On Mother’s Day (8 May 2015), Federal Treasurer The Hon Joe Hockey MP announced that ‘double dipping’ parents would no longer be able to access the government-funded paid parental leave (PPL) scheme if they would receive the same or a greater benefit from an employer-funded PPL scheme.

Since this announcement was confirmed in the Federal Budget on 12 May 2015,[1] there has been a great deal of uncertainty about what employers should do to prepare for the changes.

Some clarification has been provided with the introduction into Parliament of the Fairer Paid Parental Leave Bill 2015 (Fairer PPL Bill) on 25 June.


The Fairer PPL Bill would amend the Paid Parental Leave Act 2010(Cth) to effect the change in access to the government-funded PPL scheme outlined above from 1 July 2016. Specifically:

  • an employee seeking to access the government scheme will be required to inform the Department of Human Services (DHS) of any PPL entitlement they will receive from their employer;
  • the employee’s government PPL entitlement will be reduced proportionately by the amount of the employer-provided PPL;
  • if the employer-provided PPL is equal to or more than the employee’s entitlement under the government scheme (i.e. 18 weeks’ pay at the national minimum wage), then the employee will not be entitled to any government-funded PPL.

The Explanatory Memorandum for the Fairer PPL Bill states that this proposed change will ensure that government funds are “more fairly targeted to parents who do not also have sufficient access to employer-provided parental leave or similar payments”.

The Fairer PPL Bill also proposes to relieve employers of the “red-tape burden and compliance costs” of administering government-funded PPL payments to their employees.[2] This responsibility will be transferred to DHS from 1 April 2016, unless an employer elects to continue managing these PPL payments and the relevant employee also agrees.


The Fairer PPL Bill has been referred to the Senate Community Affairs Legislation Committee, with submissions closed on 30 July and a report due by 15 September 2015.

So the big question is: with Labour and the Greens opposed to the Fairer PPL Bill, will it be passed by the Senate?

Of the cross-bench Senators, two are understood to be opposed to the changes, two are in favour, and the remaining four are still considering their position.[3]

The Minister for Social Services has said that negotiations will take place over the terms of the Fairer PPL Bill, but has not indicated what form they might take or where concessions could be made.

In this politically uncertain environment, it is unlikely that the Bill will pass the Senate in its current form.

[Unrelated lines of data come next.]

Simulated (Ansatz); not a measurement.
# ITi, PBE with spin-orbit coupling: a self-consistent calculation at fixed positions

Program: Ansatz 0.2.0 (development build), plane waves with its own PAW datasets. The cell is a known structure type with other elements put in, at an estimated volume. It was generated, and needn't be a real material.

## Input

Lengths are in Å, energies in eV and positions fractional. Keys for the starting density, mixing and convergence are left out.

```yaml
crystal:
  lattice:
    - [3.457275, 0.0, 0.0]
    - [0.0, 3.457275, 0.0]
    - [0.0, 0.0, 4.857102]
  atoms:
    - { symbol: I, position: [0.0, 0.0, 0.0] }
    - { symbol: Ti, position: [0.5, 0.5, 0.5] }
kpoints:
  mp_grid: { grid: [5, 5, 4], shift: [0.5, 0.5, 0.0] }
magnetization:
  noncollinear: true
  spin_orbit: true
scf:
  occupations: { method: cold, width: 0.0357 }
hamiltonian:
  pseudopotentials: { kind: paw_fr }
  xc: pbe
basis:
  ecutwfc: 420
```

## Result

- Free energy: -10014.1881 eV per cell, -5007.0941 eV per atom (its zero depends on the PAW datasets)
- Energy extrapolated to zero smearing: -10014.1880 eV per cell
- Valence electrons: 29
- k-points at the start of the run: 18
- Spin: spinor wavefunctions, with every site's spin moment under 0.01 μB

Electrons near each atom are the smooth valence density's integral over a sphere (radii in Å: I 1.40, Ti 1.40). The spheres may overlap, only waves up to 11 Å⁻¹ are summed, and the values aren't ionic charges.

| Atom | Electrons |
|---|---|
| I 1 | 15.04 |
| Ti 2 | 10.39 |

The proposed changes are not intended to have any direct impact on employer PPL schemes. However, employers with such schemes in place are unlikely to support a government PPL scheme which has the arbitrary effect of making them (generous employers) pay for their employees’ PPL, while the government covers the cost of PPL for less generous employers.

In fact the Australian Chamber of Commerce and Industry indicated, in response to the Budget PPL announcement in May that employers may look at:

  • withdrawing their own PPL schemes (so employees can access the government scheme); or
  • “rejigging” employees’ remuneration packages to provide other benefits (e.g. return to work bonuses) in lieu of PPL payments.[4]

Despite the uncertainty over the Fairer PPL Bill’s fate, employers should start considering how the proposed changes may impact their existing arrangements. Given the importance of employer PPL schemes as a recruitment and retention incentive, any reduction of this benefit will need to be managed carefully.

 Considerable planning will also be required, as employers generally cannot make immediate changes to their own PPL schemes:

  • Any changes to employment contracts will require the consent of the relevant employee.
  • Variations to enterprise agreements are very difficult to make as they require both the agreement of employees and the approval of the Fair Work Commission. Employers should therefore wait until current agreements expire before proposing changes to agreement PPL provisions. Employers who are currently re-negotiating expired agreements may want to consider varying their proposed PPL clause to include benefits for parents other than PPL (see further below). Unions are likely to be on board with whatever will benefit their members to the greatest extent.
  • Policies and procedures are usually more flexible, but changes may still cause difficulties and employers should consult with their employees before doing so.

Employers might also want to consider changes they could make which would offset any reduction in employee entitlements if the Fairer PPL Bill changes do pass into law. Alternative benefits to PPL might include the employer paying for child care (or increased levels of child care), or providing parents with a bonus (or staggered bonuses) on their return to work.

Employees who are considering having children in the next few years are likely to have thought about what the changes will mean for them and what they would like to happen. Employers will benefit from canvassing these opinions and ideas and then considering how the ideas could be accommodated. Consulting with employees now will help to make future change quicker and easier to implement.